Francois Fillon secured the French Republican party's nomination for the 2017 presidential election this weekend and in doing so became the potential savior of French bond investors and the euro.
The price of French debt has plunged in recent weeks after the surprise victory of Donald Trump in the U.S. stoked fears that France's far-right party, The Front National, could pull-off a shock victory in next year's French Presidential elections.

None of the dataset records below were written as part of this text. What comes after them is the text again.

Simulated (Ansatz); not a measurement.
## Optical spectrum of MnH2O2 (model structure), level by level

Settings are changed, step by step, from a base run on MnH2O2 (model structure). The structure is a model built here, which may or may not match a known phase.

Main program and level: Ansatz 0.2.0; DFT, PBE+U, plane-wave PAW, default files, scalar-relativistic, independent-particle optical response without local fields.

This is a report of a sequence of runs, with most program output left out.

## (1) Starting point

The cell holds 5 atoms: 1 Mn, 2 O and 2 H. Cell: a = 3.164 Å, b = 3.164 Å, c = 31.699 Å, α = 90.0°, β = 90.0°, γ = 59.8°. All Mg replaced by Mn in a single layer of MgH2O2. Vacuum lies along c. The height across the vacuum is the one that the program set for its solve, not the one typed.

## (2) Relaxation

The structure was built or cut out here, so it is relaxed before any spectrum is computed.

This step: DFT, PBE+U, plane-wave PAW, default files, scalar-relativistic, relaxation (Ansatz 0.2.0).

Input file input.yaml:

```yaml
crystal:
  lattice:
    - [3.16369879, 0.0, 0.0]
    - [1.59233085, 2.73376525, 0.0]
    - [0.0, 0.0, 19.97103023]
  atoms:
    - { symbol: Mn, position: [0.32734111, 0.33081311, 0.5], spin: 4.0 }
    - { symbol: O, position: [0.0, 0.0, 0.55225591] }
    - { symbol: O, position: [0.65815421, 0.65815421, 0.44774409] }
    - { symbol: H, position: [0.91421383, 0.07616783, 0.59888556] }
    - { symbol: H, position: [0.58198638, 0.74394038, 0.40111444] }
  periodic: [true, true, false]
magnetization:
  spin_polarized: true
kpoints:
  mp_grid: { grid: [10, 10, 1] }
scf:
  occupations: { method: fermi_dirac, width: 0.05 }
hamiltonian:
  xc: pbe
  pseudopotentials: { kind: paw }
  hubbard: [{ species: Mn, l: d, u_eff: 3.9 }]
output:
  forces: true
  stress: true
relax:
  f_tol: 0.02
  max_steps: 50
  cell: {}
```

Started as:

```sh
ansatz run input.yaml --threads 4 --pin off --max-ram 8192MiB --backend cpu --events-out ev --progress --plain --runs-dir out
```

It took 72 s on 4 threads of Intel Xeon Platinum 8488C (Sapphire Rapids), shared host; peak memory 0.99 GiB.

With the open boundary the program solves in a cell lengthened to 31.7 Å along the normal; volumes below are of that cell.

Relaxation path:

Yields on 10-year French government bonds, which move inversely to prices, have risen to 0.766, up 46 basis points, since November 7, the day before the U.S. election, in concert with government debt around the world but at a much quicker pace. The move widened the yield gap between French 10 year bonds and their German 10 year equivalent in the wake of Trump's victory, meaning investors demand at least 0.5% more in return to hold French debt.
Polls have regularly shown Front National Marine Le Pen will win France's first round of voting, at which all candidates are considered, before she is defeated in a second round run-off between the two most popular candidates.
France's ruling left party is in a shambles. President Francois Hollande's approval rating recently dipped to a record low 4%. His Prime Minister Manuel Valls, over the weekend, suggested he would run for President against Hollande - potentially splitting the left's vote even further.
That means it will almost certainly fall to Fillon to defeat Le Pen and her economically disastrous protectionist platform that includes a promise to leave the European Union.
Few expected Fillon to be in this position. The former Prime Minister, who served under President Nicolas Sarkozy (and beat his former boss to the Republican nomination) was considered an outsider for his party's nomination. A combination of solid, if unspectacular, debate performances, and the lacklustre campaigning of his main rival Alain Juppe, another former Prime Minister, saw Fillon rise from long-shot to overwhelming winner, with 67% of the vote in the primary held Sunday.
Fillon has promised an "economic shock" for France, including tax cuts for corporations to bring France inline with the Eurozone average. That could boost corporate profits by about 23%, according to Exane BNP, which, on Monday, claimed that Fillion's election "could be the positive surprise of 2017."
Yet a Fillon victory also promises to be divisive. Corporate tax cuts would, in part, be financed by a hike in consumption tax, which could weigh on French consumer spending and his popularity. His plan to cut 500,000 government jobs in five years and trim €100 billion from the government budget, bringing it inline with the Eurozone average spending of 49% of GDP, will be met with vociferous opposition from unions and the political left.
France will brace itself for strikes.
"You now have a conservative right, which has a vision of French life from the 1960s and a vision of the economy from the U.K of the 1980s," said former Economy Minister Emmanuel Macron, alluding to Fillon's self-confessed admiration for former British Prime Minister Margaret Thatcher. Macron, a former Rothschild & Cie investment banker, will run as an independent candidate in the presidential elections.
For now worries about Fillon the President will take a back seat to concerns about Fillon the candidate. Analysts seem unsure if his ultra-liberal, by French standards, economic platform will alienate working class voters and boost Le Pen's prospects; or if his ultra-conservative, again by French standards, social platform will drain her support.
The most recent polls make Fillon the clear favorite for the Elysee Palace. The Republican candidate would win the first round of voting against Hollande, Macron and Le Pen, emerging with 32% of the vote against Le Pen's 22% and Macron's 13%, according to a survey conducted Nov. 25 by Odoxa-Dentsu for France 2. Fillon would then defeat Le Pen by 71% to 29% in the second round, as left-leaning voters rallied behind him to ensure Le Pen's defeat, according to the same pollster.
A second poll, commissioned by LCP and conducted Sunday night by Harris Interactive, had Fillon beating Le Pen 26% to 24% in the first round of voting, and then 67% to 33% in the second round.
The figures are likely to reassure. Bond yields on French debt have fallen 3 basis points since Friday after Fillon's nomination was confirmed. But there is a long way to go before voting on April 23 and May 7, and pollsters credibility, post Brexit and Trump, is not what it used to be.
French debt markets will remain nervous until the final tallies are in.